However, due to the cumulative effect of the multiple-correction algorithm in the correction direction, when the number of multiple corrections is high, 1-value pixels that distribute interruptedly along the acquisition direction in the slice set become linear aggregates distributed along the correction direction. It is verified that this linear aggregate will be automatically eliminated during subsequent corrections in other directions.

As shown in Figure 13, the model before Z-axis multiple correction (Figure 10a) and the model after Z-axis multiple correction (Figure 10b) are re-sliced. In the XY sections of the two models, it can be found that although the sliced images processed by 2D image segmentation have good aggregate separation characteristics, there are actually a large number of model defects such as flaky aggregates, incomplete aggregates, and interconnected aggregates in the processed binary images due to the neglect of the similarity of aggregate phase geometry between adjacent slices. More importantly, the geometry and distribution of these model defects in 3D space are random in nature and cannot be directly confirmed from XY sections by visual comparison or 2D parametric characterization methods.

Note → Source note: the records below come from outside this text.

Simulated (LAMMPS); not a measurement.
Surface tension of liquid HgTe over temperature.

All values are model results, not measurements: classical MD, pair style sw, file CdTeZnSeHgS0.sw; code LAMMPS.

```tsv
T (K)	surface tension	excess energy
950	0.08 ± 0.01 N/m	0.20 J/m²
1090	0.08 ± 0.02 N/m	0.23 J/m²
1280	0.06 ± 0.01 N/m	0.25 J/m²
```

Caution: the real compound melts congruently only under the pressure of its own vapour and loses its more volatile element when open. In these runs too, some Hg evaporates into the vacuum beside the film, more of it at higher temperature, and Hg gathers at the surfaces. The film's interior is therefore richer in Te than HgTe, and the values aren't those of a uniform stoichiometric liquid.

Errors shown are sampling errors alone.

As shown in Figure 14, in the XZ section and YZ section of the 3D voxel model (Figure 10c) that has completed X-axis multiple correction, it can be found that the linear aggregates parallel to the Z-axis distribution in the 3D voxel model (Figure 10b) have largely disappeared after the X-axis correction, but there is still a small number of interconnected aggregates and incomplete aggregates.

As shown in Figure 15, in the XZ section and YZ section of the 3D voxel model (Figure 10d) that has completed the Y-axis multiple correction, it can be found that the model defects in the asphalt concrete voxel model have been well resolved at this time.

3.2. Three-Dimensional Model Analysis

In the 3D voxel model, the aggregate volume can be determined based on the number of voxels contained in a single aggregate particle. The aggregates in the uncorrected 3D voxel model (Figure 10a) and the 3D voxel model that has completed multi-directional multiple correction (Figure 10d) are arranged in order of volume. The interconnected aggregates are multiple independent aggregates that are very close to each other and thus incorrectly identified as a single particle during image processing. They are generally larger in volume than real aggregates. To facilitate the presentation, large-volume aggregates (mainly interconnected aggregates) and small-volume aggregates (mainly flaky aggregates) are extracted from both the corrected and uncorrected voxel models. The extraction results are shown in Figure 16.

It can be found that in large-volume aggregates (Figure 16a,c), the 3D aggregates constructed by the procedure without considering the similarity of aggregate phase geometry between adjacent slices restore the 3D spatial distribution characteristics and contour characteristics of the real aggregates to a certain extent, but the model defect of interconnected aggregates is very serious and often appears along with flaky aggregates and incomplete aggregates, forming more complex comprehensive model defects. These comprehensive model defects will greatly increase the workload and difficulty of manual processing. In contrast, the aggregates constructed by the improved procedure for the 3D reconstruction of asphalt concrete mesostructures considering the similarity of aggregate phase geometry between adjacent slices have good 3D spatial distribution characteristics and contour characteristics, while the model defects are greatly reduced and the remaining small amount of interconnected aggregates can be easily solved by hand.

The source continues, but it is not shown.